Specifically they have: Type systems, compilers, debuggers, text editors, package managers, C FFI etc.

But I agree that having the data and the program in the same process has benefits.

Writing programs in SQL is one way.

Another way is to move your data to your general program with SQLite.

I like using SQL for ACID, and queries as a first filter to get the data into my program where I may do further processing with the general language.

5 comments

Another is MS SQL Server, which lets you run .NET on the database server :D "you can author stored procedures, triggers, user-defined functions, user-defined types, and user-defined aggregates in managed code"
I have had nothing but bad experiences trying to run .NET in SSIS packages -- is there another way?
I've never had the pleasure(ha) of using SSIS, but this is the stuff that I was talking about: https://learn.microsoft.com/en-us/dotnet/framework/data/adon...
> Type systems

SQL has types

> compilers

For what specifically do you need a compiler?

> debuggers

Some tasks - like the concurrency SQL enables - are just very difficult to debug with debuggers. It would be the same with any other language. What SQL does here though is to allow you to focus on the logic, not the actual concurrency,

> text editors, package managers

I feel like these two are just for filling up the space.

> C FFI

Many SQL engines have UDFs

> Type systems

Sure SQL has types, but they are checked at runtime, not compile time. Also you cannot define function input and return arguments with types that are checked before you run the program.

> compilers

If you want efficient and/or portable code. They will check your code for type errors before you run them. They give you coding assistance in your editor.

> debuggers

Being able to break a program and see its state and function stack is useful. The quality of the tools for real languages are much better than SQL.

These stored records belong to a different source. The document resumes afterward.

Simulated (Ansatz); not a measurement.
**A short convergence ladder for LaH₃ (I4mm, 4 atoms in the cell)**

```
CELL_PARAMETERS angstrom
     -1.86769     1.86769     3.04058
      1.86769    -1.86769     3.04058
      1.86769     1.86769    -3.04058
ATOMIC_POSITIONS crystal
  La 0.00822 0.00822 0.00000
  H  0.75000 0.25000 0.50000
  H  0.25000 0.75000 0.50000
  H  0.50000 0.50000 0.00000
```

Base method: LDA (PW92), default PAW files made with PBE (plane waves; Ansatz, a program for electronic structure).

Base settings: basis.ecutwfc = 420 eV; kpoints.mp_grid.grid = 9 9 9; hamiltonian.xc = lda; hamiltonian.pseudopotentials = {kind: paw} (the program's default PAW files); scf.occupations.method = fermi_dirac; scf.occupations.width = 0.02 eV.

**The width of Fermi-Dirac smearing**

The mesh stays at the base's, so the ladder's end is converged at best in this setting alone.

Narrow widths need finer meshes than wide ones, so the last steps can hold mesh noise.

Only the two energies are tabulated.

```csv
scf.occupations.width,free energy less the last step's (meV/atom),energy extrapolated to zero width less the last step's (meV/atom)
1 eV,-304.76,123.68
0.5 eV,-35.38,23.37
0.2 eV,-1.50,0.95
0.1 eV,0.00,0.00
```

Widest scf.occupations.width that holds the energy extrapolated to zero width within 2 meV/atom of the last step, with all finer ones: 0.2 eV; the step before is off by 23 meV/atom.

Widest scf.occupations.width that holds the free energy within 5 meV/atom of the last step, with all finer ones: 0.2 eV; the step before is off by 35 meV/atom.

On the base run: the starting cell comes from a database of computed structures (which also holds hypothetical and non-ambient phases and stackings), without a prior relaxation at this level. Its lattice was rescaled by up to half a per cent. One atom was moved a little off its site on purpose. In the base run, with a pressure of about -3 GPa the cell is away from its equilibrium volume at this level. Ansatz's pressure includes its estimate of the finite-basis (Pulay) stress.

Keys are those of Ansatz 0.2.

I agree that databases do concurrency better than most languages with their transactions (I mentioned I would use the db for ACID).

> text editors, package managers.

Editor support of real languages is much better than SQL.

Package managers enable code re-use.

> C FFI

Take for example Python. A huge amount of the value comes from re-using C libraries that are wrapped with a nice Python API.

You might be able to do this in SQL, but you'll have to wrap the C library yourself as there is no package manager, and no one else is doing the same thing.

> > text editors, package managers.

> Editor support of real languages is much better than SQL.

So text editors suck at supporting SQL... How is that SQL’s fault?!? Go complain to the text editor authors.

> Package managers enable code re-use.

Yup. Build one for SQL, then you can re-use SQL code. Just like someone had to build one for every other language. What does this prove about SQL being inferior to other languages? A: Nothing at all.

> What does this prove about SQL being inferior to other languages

My point is that I think it is inferior for general application/business logic programs. For queries that filter large datasets to small result sets, SQL is probably better as it has the built in indexes and query planner (plus ACID).

I am pointing out that the current environment (better text editors and package managers) favours general languages, so they are a better current choice (to use in combination with SQL) over just writing everything, including application logic, in SQL.

> I think general programming languages are better for general programs than SQL. Specifically they have: Type systems, compilers, debuggers, text editors, package managers, C FFI etc.

Non sequitur. SQL is typed; SQL can be edited in any text editor; there are lots of SQL IDEs and, arguably, debuggers and package managers. Sure, the package managers are specific to each RDBMS, but so what? Npm is no use in COBOL either. And sure, the “debuggers”, to the extent they can be said to exist, are radically different from those of “conventional” – of other – programming languages. But again, so what? A Smalltalk debugger is no use to fix the output from Intel’s latest C compiler either, or vice versa.

IOW: There is no such “SQL vs programming languages” dichotomy. SQL is just another programming language, with its own strengths and weaknesses, just like all the rest of them. “The rest” are not distinguished from SQL by somehow magically all having the attributes you claim for them: Some have them, some don't; some have this but not that, some others, the other way around. Someone built all those IDEs and debuggers and package managers for (some / many / most of) those other languages; you can build them for SQL too.

Another option is to use an approach like Prevayler: https://prevayler.org/

The basic notion is you keep your data hot in RAM and manage it directly. You make every change an object (or a command), and write that out serially to a log before you execute it. That gets you the ACID guarantees but with no I/O but linear writes, so it can be extremely fast.

It only makes sense when your data fits conveniently in RAM, but that's a lot of things.

I don't consider querying a relational database, transforming its data, or validating its state transitions to be general programs. I consider those to be special purpose programs, which benefit from special purpose tools tailored for writing them. SQL is one such tool.